Urgency to Build a Dam

Urgency to Build a Dam and Justification for Taking Land through Eminent Domain

© Richard Wasserman, 2010

The Flood of 1955 increased the urgency for government action.  The federal government authorized a U.S. Army Corp of Engineers study on flood control along the Delaware River and the feasibility of building a dam at Tocks Island, just north of Stroudsburg. On January 1, 1962, the US Congress established the Delaware River Basin Commission, consisting of one representative from New York, New Jersey, Pennsylvania, and Maryland. On October 23, 1962, Congress passed the Flood Control Act of 1962. Pending appropriate feasibility studies, the Act authorized the construction of a dam at Tocks Island just 5 miles north of the Delaware Water Gap.[1] It also authorized the creation of a recreation area along what would be a 37 mile long lake created by the dam. The National Park Service was to manage this property.

In the late 1950s and early 1960s states along the river had started purchasing limited parcels of land in anticipation of larger flood-control efforts. After the 1962 federal legislation, but before the dam had been fully approved, the U.S. Army Corp of Engineers began buying properties or taking properties through eminent domain powers. Ultimately the Corp’s plan was to buy 23,000 acres for the dam and reservoir and another 47,000 acres for a surrounding recreational area to be managed by the National Park Service. Local papers described the take-over as being done with “a heavy hand.”[2]

Many residents felt they were offered a fraction of what their land was worth, and if they refused the property was condemned. Between the years 1966 and 1970 10,000 properties were bought or condemned. According to a Seton Hall University researcher, “Park records show that more than 3,000 homes occupied by nearly 8,000 people were razed, 25 summer camps, 125 farms and more than 100 businesses, seven churches and three schools were all demolished or abandoned.” The towns of Bushkill and Dingmans Ferry were substantially emptied out.[3]

[1] Albert, Richard C. Damming the Delaware: The Rise and Fall of Tocks Island Dam, Pennsylvania State University Press, 1987, p. 64.
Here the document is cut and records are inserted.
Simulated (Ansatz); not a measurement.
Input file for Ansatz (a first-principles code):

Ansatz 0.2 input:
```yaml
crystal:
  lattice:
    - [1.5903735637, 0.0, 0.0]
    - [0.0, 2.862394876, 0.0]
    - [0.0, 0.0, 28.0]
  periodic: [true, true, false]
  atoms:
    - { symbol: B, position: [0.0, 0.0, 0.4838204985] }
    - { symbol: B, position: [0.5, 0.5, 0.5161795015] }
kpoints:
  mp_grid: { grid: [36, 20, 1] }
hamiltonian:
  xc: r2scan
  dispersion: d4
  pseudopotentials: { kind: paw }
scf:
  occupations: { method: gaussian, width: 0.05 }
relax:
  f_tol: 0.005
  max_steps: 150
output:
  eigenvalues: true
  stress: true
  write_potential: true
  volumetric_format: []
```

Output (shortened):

[2] Dave Pierce, “Gov’t used ‘eminent domain’ to acquire land,” Pocono Record, August 13, 2001. Accessed on line on February 3, 2016. http://www.poconorecord.com/apps/pbcs.dll/article?AID=/99999999/NEWS/60711015

[3] Judy Peet, “A Bitterness Runs Through It,” The [Newark] Star Ledger, 23 November, 2003, p.19, cited in Kathleen Duca-Sandberg, The History and Demise of the Tocks Island Dam Project: Environmental war of the War in Vietnam.” MA Thesis. Seton Hall University. April 14, 2011, p. 2.